Fan drops ball
COLUMBUS, Ohio >> It was a night of almosts for a lifelong baseball fan.
I almost saw my first no-hitter and I almost got my first ball at a game.
But in the end, all I walked away with were memories, a souvenir program and the knowledge that I blew a golden opportunity.
I've been going to Major League Baseball games since I was 5, mostly in Pittsburgh, but also in San Diego, Los Angeles and even at Aloha Stadium when the Cardinals and Padres played a series in 1997.
The Hawaii Islanders were long gone by the time I moved to Hawaii in 1994, so Tuesday night's game at cozy Cooper Stadium was my first experience with minor league baseball. My girlfriend and I took in a contest between the Columbus Clippers (the New York Yankees Triple-A team) and the Louisville Bats (Cincinnati Reds).
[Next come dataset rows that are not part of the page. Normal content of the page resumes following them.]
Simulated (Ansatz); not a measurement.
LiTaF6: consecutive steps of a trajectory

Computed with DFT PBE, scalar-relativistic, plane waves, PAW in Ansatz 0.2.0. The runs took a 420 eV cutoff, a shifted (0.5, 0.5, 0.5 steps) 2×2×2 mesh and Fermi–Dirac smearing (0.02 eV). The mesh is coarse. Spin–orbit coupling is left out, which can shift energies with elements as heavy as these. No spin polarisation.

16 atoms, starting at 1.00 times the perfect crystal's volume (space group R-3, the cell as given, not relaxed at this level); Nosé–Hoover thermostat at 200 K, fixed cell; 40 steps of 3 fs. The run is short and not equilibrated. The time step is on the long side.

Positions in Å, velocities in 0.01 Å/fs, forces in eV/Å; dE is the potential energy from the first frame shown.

I was disappointed at first to see that highly touted pitcher Brandon Claussen wouldn't be throwing, but the Clippers' Jorge De Paula made me forget all about Claussen.
De Paula walked the first batter of the game and I settled into my seat 13 rows behind the home team's dugout thinking it might be an ugly game.
Boy was I wrong.
The game sailed into the fourth inning before I noticed that De Paula hadn't given up a hit. He worked through the fifth and sixth innings, and still no hits for Louisville.
Now, I've seen some great feats at the ballpark, including game-ending home runs, division-clinching victories and inside-the-park homers.
I saw Barry Bonds as a skinny rookie in 1986 (after he spent 40-plus games in an Islanders uniform), Willie Stargell in his final season and certain Hall-of-Famers like Rickey Henderson, Dennis Eckersley and Tony Gwynn.
But I've never seen a no-hitter.
De Paula worked through the seventh and the first two batters of the eighth, and I was thinking I might actually see one. After the right-hander ended the eighth with a strikeout, he pumped his fist a couple of times as he walked toward the dugout, got the baseball from his catcher -- and lobbed it directly toward me!
I jumped out of my seat, arms outstretched, tracking the ball as it descended toward me.
I knew I had it. The people in the row ahead of me weren't tall enough to reach it. I was going to get a baseball directly from a pitcher who was about to toss a no-hitter!
I reached up for the ball, it hit my cupped hands.
And I dropped it.
It rolled away down the aisle (I momentarily thought about diving for it) and was scooped up by a little girl. And I was left empty-handed and at the mercy of the fans around me.
My error must've unnerved De Paula, because he allowed a single up the middle to the first batter in the ninth. The crowd gave him a standing ovation as Columbus manager Bucky Dent walked out to the mound to relieve him, and he responded by tipping his cap.
He'll most likely be pitching in pinstripes some day at Yankee Stadium, but I bet he'll always remember his near-miss.
I just hope he doesn't blame me for messing with his mojo.
I'll add his gem to my list of baseball memories. And you can bet I'll take a lesson from my experience: Always bring a glove to the ballgame.
Tim Crouse is a freelance writer in Columbus, Ohio, and former copy editor for the Star-Bulletin.